Japanese (125 million speakers)

Japanese is commonly thought to have derived from Austro-Asiatic and Altaic roots.  The two other indigenous languages in the area, Ainu and Ryukyuan, have now become virtually extinct.  Japanese is represented by   four writing systems.  The Chinese characters, or kanji, were introduced to Japan in the late 6th century with the introduction of Buddhism from China.  From kanji developed hiragana, a cursive style of writing kanji, and katakana, an abbreviation of kanji characters.  Finally, romaji, an alphabetized writing system, is used to express Japanese words in the alphabet to foreigners.


Phonology

Japanese words are made up of consonant + vowel syllables   (CV) with two exceptions:  syllable-final nasals*,  e.g. 'pan', bread and geminate consonants, e.g. 'dokkiri', an expression of being surprised.  Such consonant units are known as mora, which correspond to the letters of hiragana and katakana.  This CV phonological system produces interesting results when foreign words are borrowed into Japanese.  For example, 'Stanford' becomes 'sutanfo:do', 'C++' becomes 'shi:pulasupulasu', and 'raspberry ice cream' becomes 'razuberi:aisukurimu'.

* A nasal is a sound produced with the lowering of the soft palate so that air may pass through the nose.  For example, /m/, /n/, ng.gif (865 bytes) in English.


Sociolinguistics

One of the major factors  contributing to the context-dependent variation in Japanese is gender distinction in speech forms.  For example, in first person pronouns 'watashi', is used by both genders but is used by females in more informal situations than males.  Similarly, 'anata' (second person, polite form) is used by both genders in formal situations, but in informal situations, males use 'omae', whereas females use 'anta', a shortened form of 'anata'.  Another lexical item that exhibits gender distinction is sentence-final particles*.  'Ne' and 'zo' are only used by males, whereas 'wa' is only used by females.  Clausal nominalizers**, 'no', and 'koto' as well as the ending that indicates doubt, 'kashira', are also limited to female speech.  As a result,  female speech is considered in the culture to sound more soft and polite than male speech.
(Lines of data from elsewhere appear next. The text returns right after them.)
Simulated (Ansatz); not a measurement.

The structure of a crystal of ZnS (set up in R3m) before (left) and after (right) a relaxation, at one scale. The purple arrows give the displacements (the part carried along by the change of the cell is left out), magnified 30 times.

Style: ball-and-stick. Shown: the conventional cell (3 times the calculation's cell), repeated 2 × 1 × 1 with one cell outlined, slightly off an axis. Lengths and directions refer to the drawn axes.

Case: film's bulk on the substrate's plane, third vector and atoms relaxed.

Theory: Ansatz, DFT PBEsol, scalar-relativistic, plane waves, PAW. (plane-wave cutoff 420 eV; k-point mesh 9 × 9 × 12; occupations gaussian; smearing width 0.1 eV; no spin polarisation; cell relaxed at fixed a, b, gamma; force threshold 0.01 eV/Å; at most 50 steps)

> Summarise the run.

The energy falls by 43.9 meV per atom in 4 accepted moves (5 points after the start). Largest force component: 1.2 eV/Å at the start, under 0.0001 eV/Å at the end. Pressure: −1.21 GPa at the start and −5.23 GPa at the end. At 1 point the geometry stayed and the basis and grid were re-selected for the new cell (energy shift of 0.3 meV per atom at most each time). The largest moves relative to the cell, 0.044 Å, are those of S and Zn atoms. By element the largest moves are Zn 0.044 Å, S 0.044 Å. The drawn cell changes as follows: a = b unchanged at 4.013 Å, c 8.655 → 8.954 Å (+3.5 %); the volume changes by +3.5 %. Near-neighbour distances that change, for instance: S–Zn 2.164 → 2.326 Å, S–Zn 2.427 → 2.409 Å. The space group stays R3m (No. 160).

watashi-wa yotteiru        male/female speech

'I am drunk'

omae-wa yotteru-zo        male speech

anta-wa yotteiru-wa        female speech

'You are drunk'

* A particle is usually a very short word, sometimes, though not always, a clitic (a grammatical element treated as an independent word in syntax but forming a phonological unit with the word that precedes or follows it), and generally not falling under any of the traditional parts of speech.

** A clause is any syntactic unit whose structure is or is seen as reduced from that of a sentence.  A nominalizer is a very short word that makes a noun or a noun phrase from any other kind of unit.